We hone the conflict story by telling and retelling versions of it to ourselves and others, adding in juicy bits of information as they occur in order to further our case of victimization.

As this story takes shape in our minds, we typically talk to the people around us to get their feedback.  Naturally, we select people who display sympathy and as a result... we get lots of sympathy.  We might choose to take an active approach toward resolution by hiring an attorney or a mediator to help us get through the problem.  

If we hire an attorney, she'll listen to our conflict story, shape an argument out of it that is supported by law, then prepare that argument for the judge.  If we choose to work with a mediator, we'll tell our story to the other party directly in the hopes of talking it through.  In either case, we expect to convey our understanding of the situation clearly enough that we sway another person's beliefs.

I recently had an experience that brought home the limitations of this strategy when I got a text from my elderly neighbor regarding my dog. Unlike most dog disputes, in this case Barbara likes my dog too much.  She routinely lets him into her home, feeds him tasty treats and cuddles up with him on her couch to watch television.  My gregarious dog will escape all types of containment for Barbara’s affection.  

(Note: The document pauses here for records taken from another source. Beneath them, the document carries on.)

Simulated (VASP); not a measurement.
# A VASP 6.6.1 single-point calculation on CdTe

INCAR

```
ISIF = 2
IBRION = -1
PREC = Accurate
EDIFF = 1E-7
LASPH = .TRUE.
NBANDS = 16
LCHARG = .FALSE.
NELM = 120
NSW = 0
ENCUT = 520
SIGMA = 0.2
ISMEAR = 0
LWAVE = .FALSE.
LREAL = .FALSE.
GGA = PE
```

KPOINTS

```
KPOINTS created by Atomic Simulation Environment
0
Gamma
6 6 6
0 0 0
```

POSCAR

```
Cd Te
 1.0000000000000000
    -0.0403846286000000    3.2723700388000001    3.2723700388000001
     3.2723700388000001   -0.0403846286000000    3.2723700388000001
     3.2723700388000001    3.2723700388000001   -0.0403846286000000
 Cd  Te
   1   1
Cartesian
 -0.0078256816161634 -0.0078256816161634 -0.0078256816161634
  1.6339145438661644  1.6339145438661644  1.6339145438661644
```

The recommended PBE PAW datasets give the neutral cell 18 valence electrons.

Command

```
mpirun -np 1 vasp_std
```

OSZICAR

After months of apologizing for my dog’s trespassing, politely asking for her to not feed him, and explaining the dangers and inconvenience of not being able to call to him to come home when she lets him inside, the issue came to a head one cold night when she sent a photo of my dog curled up at her feet under a blanket with the caption Just chillin'.  I quickly texted back Please don't let my dog in your house.

She answered I care about Zephyr and would never do anything to hurt him and I responded and we went back and forth for too long.  After a frightfully emotional exchange of texts in which I continued to devolve, I stepped away from my phone.  I realized I had exhausted my capacity for reasonable dialogue.  I was entering crazy-land.  This was scary because in that topsy-turvy conflict-mind, if I stopped texting, the nutty neighbor wins. 

In order to tear myself away from the compelling Last Word, I told myself I was "letting go."  This felt much better than "giving up." I had to let go of my need to win this argument, which meant I had to let go of the opportunity to be right.  In fact, even though we were the only two people engaged in this mud-fest, I had to let go of the chance to be seen as the sensible, intelligent person that I like to believe I am.  

Letting go of being right and winning the argument freed me to reframe the situation.  It was like the polarizing dynamic of our text exchange held me in a lock-down with a lonely, aging widow.  Once I realized there was nothing TO win, I was able to move forward into a new picture of the situation.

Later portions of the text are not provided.